# Definition of second and QM

Wikipedia says that the (newly proposed, more rigorous) definition of a second is:

The second, symbol s, is the SI unit of time. It is defined by taking the fixed numerical value of the caesium frequency ΔνCs, the unperturbed ground-state hyperfine transition frequency of the caesium 133 atom, to be 9192631770 when expressed in the unit Hz, which is equal to s−1.

My question: at such a tiny scale (the scale of atoms), do the probabalistic laws of quantum mechanics make this definition imprecise in any way?

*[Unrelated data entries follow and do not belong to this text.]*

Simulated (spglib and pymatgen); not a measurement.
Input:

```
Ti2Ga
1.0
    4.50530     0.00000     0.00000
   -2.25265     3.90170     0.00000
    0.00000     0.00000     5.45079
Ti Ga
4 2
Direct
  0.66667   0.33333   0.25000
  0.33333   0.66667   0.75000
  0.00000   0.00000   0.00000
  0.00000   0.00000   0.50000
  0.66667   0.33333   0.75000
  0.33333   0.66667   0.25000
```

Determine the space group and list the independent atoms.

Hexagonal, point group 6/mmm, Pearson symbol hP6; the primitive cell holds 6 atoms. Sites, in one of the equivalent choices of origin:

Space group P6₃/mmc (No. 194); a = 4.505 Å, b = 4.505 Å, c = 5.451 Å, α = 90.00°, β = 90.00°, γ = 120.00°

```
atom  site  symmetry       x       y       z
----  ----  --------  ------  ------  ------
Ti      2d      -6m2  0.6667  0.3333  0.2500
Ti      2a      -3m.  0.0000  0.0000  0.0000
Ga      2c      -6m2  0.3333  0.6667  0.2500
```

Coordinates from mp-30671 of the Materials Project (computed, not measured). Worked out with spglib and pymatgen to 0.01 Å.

• No, in fact the laws of quantum mechanics are the only thing that let this work in the first place. They produce the discrete energy levels that are being transitioned between in the 'hyperfine transition frequency' they talk about. – knzhou Jan 19 '18 at 9:08
• What do you mean by imprecise? You certainly can't measure a time interval with perfect precision under this definition, but you can't measure a time interval with perfect precision under any definition. – Chris Jan 19 '18 at 9:11
• @Chris I'm obviously not talking about measuring time intervals with perfect precision in the real world. I am talking about the definition of a second, and that's it. – user182050 Jan 19 '18 at 9:17
• @AlexAdamov It's not really clear what it means for a definition to be "precise," though. The only thing that comes to mind is "you get a different thing if you measure the same interval twice," but that's a real world precision thing. (And a sense in which this definition is very, very precise, for that matter) – Chris Jan 19 '18 at 9:22
• @The_Sympathizer you are spot on, my friend. – user182050 Jan 19 '18 at 10:42

No, Quantum Mechanics actually makes this definition of a second really precise. The fact that energies of the different states of the Caesium atom are quantised makes it possible to define the exact frequency of this transition (remember $E = h\nu$) so that you can actually have an incredibly precise definition of a second in terms of an integer number times the period $1/\nu$. The hyperfine transition is actually a correction to 'usual Quantum Mechanics' coming from Relativity, so that the energy $E$ is tiny compared with the energies of other excited states. Why they use this particular transition? It must be related with the precision to which it can be measured, but I am not an expert in atomic physics.